Sources: Lawmakers to Introduce Legislation Allowing Bankruptcy, Oversight for City and CPS
"Chicago Tonight” has learned that Gov. Bruce Rauner and top Republican leaders are planning to introduce legislation aimed at an emergency financial takeover of the city of Chicago and Chicago Public Schools. This comes in light of an imminent $500 million shortfall within the Chicago Public Schools system.
The Republican leaders are set to announce the legislation tomorrow, but Paris Schutz has the exclusive information tonight.
Sources tell “Chicago Tonight” that the governor and his top two legislative leaders – Senate minority leader Christine Radogno and House minority leader Jim Durkin will file a package of legislation Wednesday that would allow for an emergency financial oversight board appointed by the state to take over the financially strapped school district. Other legislation would allow for emergency financial oversight of the credit-beleaguered city of Chicago.

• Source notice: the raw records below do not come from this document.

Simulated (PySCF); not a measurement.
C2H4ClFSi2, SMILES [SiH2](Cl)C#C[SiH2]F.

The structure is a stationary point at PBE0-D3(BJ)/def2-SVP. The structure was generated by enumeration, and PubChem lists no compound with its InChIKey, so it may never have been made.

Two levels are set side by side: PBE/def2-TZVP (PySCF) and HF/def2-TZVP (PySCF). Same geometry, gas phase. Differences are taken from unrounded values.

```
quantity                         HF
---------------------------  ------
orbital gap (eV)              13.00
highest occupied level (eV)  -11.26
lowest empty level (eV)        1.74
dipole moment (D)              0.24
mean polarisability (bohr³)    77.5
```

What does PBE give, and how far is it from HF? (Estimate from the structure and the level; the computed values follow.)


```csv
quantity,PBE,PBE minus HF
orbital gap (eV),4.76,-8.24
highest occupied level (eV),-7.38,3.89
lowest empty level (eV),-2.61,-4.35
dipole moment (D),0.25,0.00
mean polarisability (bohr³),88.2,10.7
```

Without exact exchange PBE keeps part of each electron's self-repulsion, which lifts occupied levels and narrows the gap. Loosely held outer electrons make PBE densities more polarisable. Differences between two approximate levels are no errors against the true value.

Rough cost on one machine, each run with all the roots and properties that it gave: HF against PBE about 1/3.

Legislation would also allow for CPS and the city of Chicago to declare bankruptcy – something by law both cannot currently do.
We’re also told that the legislation would call for an elected Chicago Public Schools board once the financial situation is remediated. This, in light of the fact that CPS has set now as a deadline to receive $500 million in relief from the state or else lay off thousands of employees, including teachers.
So far, no pink slips have gone out.
I asked the governor today if that left bankruptcy as the only other option to save the entire system from failing. The governor hinted at big new efforts at relief for CPS, but did not get into specifics.
“I’m very concerned about the trajectory of where we’re going for CPS,” Rauner said. “We are going to take action to protect the school children so they have good access to teachers, and effective children. We’re going to protect the children and the taxpayers too. We’re in heated negotiations right now. I won’t go into further detail.”
The governor went on to say he couldn’t guarantee CPS layoffs wouldn’t happen.
Neither the governor’s office or Radogno and Durkin are confirming the details of this plan. The move is not without precedent. Currently, a financial oversight panel is in charge of finances for the school districts in East St. Louis and North Chicago.
The mayor's office slammed the proposal in a statement sent to "Chicago Tonight" from spokeswoman Kelley Quinn:
The mayor is 100 percent opposed to Gov Rauner's 'plan' to drive CPS bankrupt. If the governor was serious about helping Chicago students, he should start by proposing – and passing – a budget that fully funds education and treats CPS students like every other child in the state.”
Chicago Public Schools CEO Forrest Claypool also slammed the rumored legislation. In a statement to "Chicago Tonight," he said:
The governor is defending a school funding system that is separate but unequal. Our children are facing systematic discrimination. CPS represents 20 percent of state enrollment but gets just 15 percent of state funding, even though 86 percent of our children live in poverty.
“The missing 5 percent represents nearly $500 million, the exact amount of our budget gap. Our children's futures are just as important as those in the suburbs and downstate. But the state does not value them equally.
“Not only that, the governor's comments are deeply irresponsible as CPS and the CTU are working feverishly to reach a deal that would cut costs while preventing midyear layoffs, and the district prepares for even deeper cuts to the bureaucracy.”
The Chicago Teachers Union also lambasted the idea of bankruptcy or a state takeover, saying that CPS should have never relied on $500 million in relief from the state. They argue that the revenue should come from the city, and from renegotiating financial swap deals with banks that cost the district hundreds of millions of dollars.
The package of legislation being floated would have to pass the Democratic-controlled General Assembly. Lawmakers are currently not scheduled to return to Springfield until next Wednesday.